Reclaimed plateaus provide a diverse landscape: meadows surrounded by forests, which provide shelter and alternative grub. So long as humans don’t interfere, Jenkins said, “elk can survive just about anywhere. They’ve just got to have some grass.”
In 1997, a year before the bridge leading to Ledford’s land was constructed, 4,000 people gathered on the grassy slope of a reclaimed mine in Perry County as Patton threw open the doors of a trailer and an elk stepped foot on Kentucky land for the first time in more than 150 years.
Since then, Kentucky elk have been closely monitored by researchers such as Jenkins and Bowling. Absent any real predators, the animal’s population has exploded: The state is now home to 13,000 elk and counting, all clustered in the 16 counties of coal country.
The ecological impact of refilling that niche has not been fully charted, but it can only be positive, Bowling said. “Having the natural breadth and scope of your species is good,” he said.

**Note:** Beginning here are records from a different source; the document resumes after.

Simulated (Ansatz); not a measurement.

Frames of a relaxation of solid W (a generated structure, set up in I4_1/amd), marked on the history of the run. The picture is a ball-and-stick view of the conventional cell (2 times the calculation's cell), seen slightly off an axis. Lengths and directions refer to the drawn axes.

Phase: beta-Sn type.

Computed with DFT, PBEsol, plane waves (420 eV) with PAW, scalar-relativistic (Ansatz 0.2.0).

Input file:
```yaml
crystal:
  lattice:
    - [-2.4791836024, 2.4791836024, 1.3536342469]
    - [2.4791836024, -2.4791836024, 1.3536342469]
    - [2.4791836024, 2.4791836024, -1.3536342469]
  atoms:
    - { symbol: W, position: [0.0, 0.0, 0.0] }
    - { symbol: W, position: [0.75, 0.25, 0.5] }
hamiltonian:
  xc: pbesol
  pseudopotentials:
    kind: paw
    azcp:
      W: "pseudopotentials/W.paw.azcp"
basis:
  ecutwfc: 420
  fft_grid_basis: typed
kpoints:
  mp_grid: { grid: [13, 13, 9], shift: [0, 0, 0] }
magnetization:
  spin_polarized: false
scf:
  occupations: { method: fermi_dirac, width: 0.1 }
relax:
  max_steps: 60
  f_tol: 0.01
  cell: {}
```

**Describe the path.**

The economic impact is tangible. The state now issues a couple of hundred tags for elk hunting each year, and a small market has developed — elk sightseeing tours, elk hunting guides — that adds about $5 million to local economies, according to the state fish and wildlife department.
The elk industry will not come close to replacing what was lost when coal left, but “coal business will not be back,” said Rodney Gardner, a naturalist at Jenny Wiley State Resort Park in Floyd County.
Gardner, 47, who grew up nearby, leads elk tours on the mine where his father once worked; it was reclaimed in 1986. One morning in March, as the sun peeked over the mountain, Gardner halted his bus beside a group of animals, each about 5 feet tall, with brown fur coats and bushy tails hugging their rumps. The seven passengers on board slid to the windows to get a better look, pulling out their phones and snapping pictures.
Half a century ago, this grassy plateau was an open coal mine. Half a century before that, it was a mountain peak; a sharp eye can still make out the hint of the valley that has since been filled. Shrubs and trees — pines, sycamores, trees of heaven — have sprung up, as well as a regional detention center and a small airport.
Boone’s Ridge has a similar history, and is also filled with elk. As Ledford drove his pickup, he leaned forward, thinking he spotted a couple, then relaxed at the sight of what he called “elk rocks,” the big chunks of sandstone or limestone left over from when the land was being mined.
“Some of these rocks look like elk and they fool you, and it gets annoying when the same darn rock fools you 30 times,” he said.
Ten minutes later, he pointed out a herd of 20 elk loping through a dip in the plateau. The animals kicked their legs back sharply as they ran, their heads still, looking straight ahead. A bull paused where the grassland became mountain, his horns thrown in sharp relief by the sun. He stood there, still and proud as the stone ridge behind him, then bolted off out of sight.